If such prices remain, the $75,200 that has been budgeted for general assistance this year will not be enough, the city manager said.
“We expect increased activity,” he said. “And we would anticipate that the cost of rentals in the area will begin to reflect the cost of fuel oil as well.”
The Brewer School Department has budgeted nearly $400,000 for transportation this year, mostly to bus students to and from school, but fortunately has contracts with Cyr Bus Line of Old Town so gasoline costs should not affect the district’s expenses, Superintendent Dan Lee said Saturday.
Transportation to and from school will not be cut, but field trips, music trips and athletic trips, which fall under separate budget lines, could be reduced if high gas prices continue, former superintendent Betsy Webb said Friday.
“Lester [Young, school business manager] and I had preliminary conversations about how it would impact field trips and sporting events,” she said. “Lester and the new superintendent will have to sit down and stay on top of that and stay very conscious of how it impacts [transportation].
“Fortunately, we have a locked-in price with the city [for fuel oil],” Webb said.
Lee, who recently was hired by Brewer from SAD 3, which spans 440 square miles in the Unity area, said rural districts are going to feel the gas crunch much harder than compact communities such as Brewer.

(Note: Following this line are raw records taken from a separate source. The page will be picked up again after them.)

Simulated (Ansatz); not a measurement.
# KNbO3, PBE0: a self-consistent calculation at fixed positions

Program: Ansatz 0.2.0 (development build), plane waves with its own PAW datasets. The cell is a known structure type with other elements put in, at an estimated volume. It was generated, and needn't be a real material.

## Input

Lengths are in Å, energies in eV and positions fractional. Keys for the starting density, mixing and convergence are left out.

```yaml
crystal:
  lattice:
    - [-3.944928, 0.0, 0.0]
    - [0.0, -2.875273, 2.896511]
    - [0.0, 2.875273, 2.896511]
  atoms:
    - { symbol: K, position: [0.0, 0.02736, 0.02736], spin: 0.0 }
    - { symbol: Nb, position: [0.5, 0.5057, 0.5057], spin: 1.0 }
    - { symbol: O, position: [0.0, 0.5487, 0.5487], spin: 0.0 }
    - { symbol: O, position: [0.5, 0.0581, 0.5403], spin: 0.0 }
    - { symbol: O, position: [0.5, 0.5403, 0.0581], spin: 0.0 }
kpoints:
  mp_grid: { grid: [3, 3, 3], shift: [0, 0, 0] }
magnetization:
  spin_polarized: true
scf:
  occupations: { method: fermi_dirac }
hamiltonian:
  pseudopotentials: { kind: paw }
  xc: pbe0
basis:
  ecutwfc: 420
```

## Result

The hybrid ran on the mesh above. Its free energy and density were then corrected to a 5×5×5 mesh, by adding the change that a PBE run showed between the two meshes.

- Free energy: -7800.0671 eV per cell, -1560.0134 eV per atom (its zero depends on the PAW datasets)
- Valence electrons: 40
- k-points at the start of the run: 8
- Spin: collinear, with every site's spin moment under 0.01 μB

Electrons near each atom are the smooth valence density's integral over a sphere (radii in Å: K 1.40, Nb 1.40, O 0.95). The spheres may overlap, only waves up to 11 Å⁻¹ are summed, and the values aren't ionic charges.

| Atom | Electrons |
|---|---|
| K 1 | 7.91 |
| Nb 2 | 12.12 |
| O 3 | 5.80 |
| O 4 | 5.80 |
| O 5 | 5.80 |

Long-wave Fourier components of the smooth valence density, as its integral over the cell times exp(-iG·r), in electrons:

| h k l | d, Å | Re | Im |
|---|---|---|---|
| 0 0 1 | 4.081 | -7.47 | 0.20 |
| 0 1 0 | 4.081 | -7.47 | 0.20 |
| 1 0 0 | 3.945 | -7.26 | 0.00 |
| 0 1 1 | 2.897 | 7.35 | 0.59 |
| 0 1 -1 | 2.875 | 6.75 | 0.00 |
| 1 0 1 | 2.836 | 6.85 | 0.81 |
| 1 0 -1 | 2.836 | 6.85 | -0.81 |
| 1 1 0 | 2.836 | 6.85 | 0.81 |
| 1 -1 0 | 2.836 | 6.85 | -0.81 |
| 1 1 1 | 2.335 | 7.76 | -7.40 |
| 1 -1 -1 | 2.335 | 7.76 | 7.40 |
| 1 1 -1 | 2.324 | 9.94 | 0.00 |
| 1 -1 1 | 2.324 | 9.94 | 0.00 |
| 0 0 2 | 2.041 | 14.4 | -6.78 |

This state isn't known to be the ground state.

Lee, who called the Bangor Daily News on Saturday from Missoula, Mont., said SAD 3, which employs its own drivers, luckily locked in gas at less than $2 a gallon earlier in the year.
“A year ago I was getting it at 90 cents a gallon,” he said. “I have no idea what’s going to happen next year.”
The Brewer Police Department has $10,000 budgeted for gas this year, Acting Chief Danny Green said Friday.
“Obviously we are, just like everyone else, very concerned,” he said. “We are anticipating some conservation measures in the future. We expect we’re going to do something.”
Department heads soon will brainstorm on ways to keep gasoline expenditures low, the city manager said.
“We will be getting together at the staff level in the near future to discuss creating ways that we can conserve and still maintain the level of service,” Bost said. “That’s not necessarily going to be easy.”